Northwest Avenue has paved bike lanes north (or northeast actually) of W. Bakerview, but there are no streetlights and few lights from houses along the way. When I first began riding that way in January of 2009 it was dark in the morning and evening. I was nervous about riding home after work, because there can be a lot of rush hour car traffic and the speed limit is 50 mph. Also, the road was closed because of flooding for a couple of weeks that winter, and for flood control work last summer. The alternate route is Pacific Highway, which runs parallel to I-5 and is reached by turning left at the intersection of Northwest Ave. and W. Bakerview, then right just past Fred Meyer, before crossing the freeway overpass. This road has an unreliable shoulder and several rollers, but it gets light from I-5 and the airport on the other side of the freeway. I rode home on Pacific Hwy. for the first few months until the daylight began to last past 5pm, then I switched to riding Northwest all the way home. Oddly, the following winter the darkness didn't bother me. I guess after riding all summer I knew all the bad spots in the pavement, driveways, mailboxes and other landmarks.

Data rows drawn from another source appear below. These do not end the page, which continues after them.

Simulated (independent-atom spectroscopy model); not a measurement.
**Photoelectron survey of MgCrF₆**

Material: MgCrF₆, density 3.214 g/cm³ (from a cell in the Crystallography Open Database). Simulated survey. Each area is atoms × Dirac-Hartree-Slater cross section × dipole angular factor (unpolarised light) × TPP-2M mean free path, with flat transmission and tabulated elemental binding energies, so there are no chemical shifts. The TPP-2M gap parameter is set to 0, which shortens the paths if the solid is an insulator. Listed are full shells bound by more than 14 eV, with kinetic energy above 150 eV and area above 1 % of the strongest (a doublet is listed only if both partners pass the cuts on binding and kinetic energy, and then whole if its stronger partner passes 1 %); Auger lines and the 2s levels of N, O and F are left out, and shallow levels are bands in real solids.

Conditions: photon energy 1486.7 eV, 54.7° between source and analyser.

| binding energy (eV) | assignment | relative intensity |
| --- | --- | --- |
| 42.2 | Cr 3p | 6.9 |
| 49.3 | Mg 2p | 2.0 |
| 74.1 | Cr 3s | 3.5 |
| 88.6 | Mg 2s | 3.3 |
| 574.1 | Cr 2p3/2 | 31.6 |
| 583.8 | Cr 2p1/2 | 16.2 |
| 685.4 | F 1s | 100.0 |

Last summer the section of Northwest Ave. between the freeway and W. Bakerview was closed for several weeks while the city of Bellingham put in bike lanes and a roundabout at the freeway ramps. This made my morning hill-climb much smoother and easier, but the configuration of the roundabout makes the return trip a bit tricky. The roundabout is oval-shaped and bulges out to the right, where two car lanes merge on to the freeway entrance. Apparently the engineers couldn't figure out exactly how to route the bike lane through the roundabout, so they used the common expedient of just making it go away by not painting the line on the pavement.
On Monday the 7th, the forward-thinking and socially responsible Bellingham City Council voted to put in bike lanes on the rest of Northwest Ave. from the freeway in to town. Maybe they will figure out a solution to the roundabout problem, too. Maybe something modeled after a railroad crossing would work.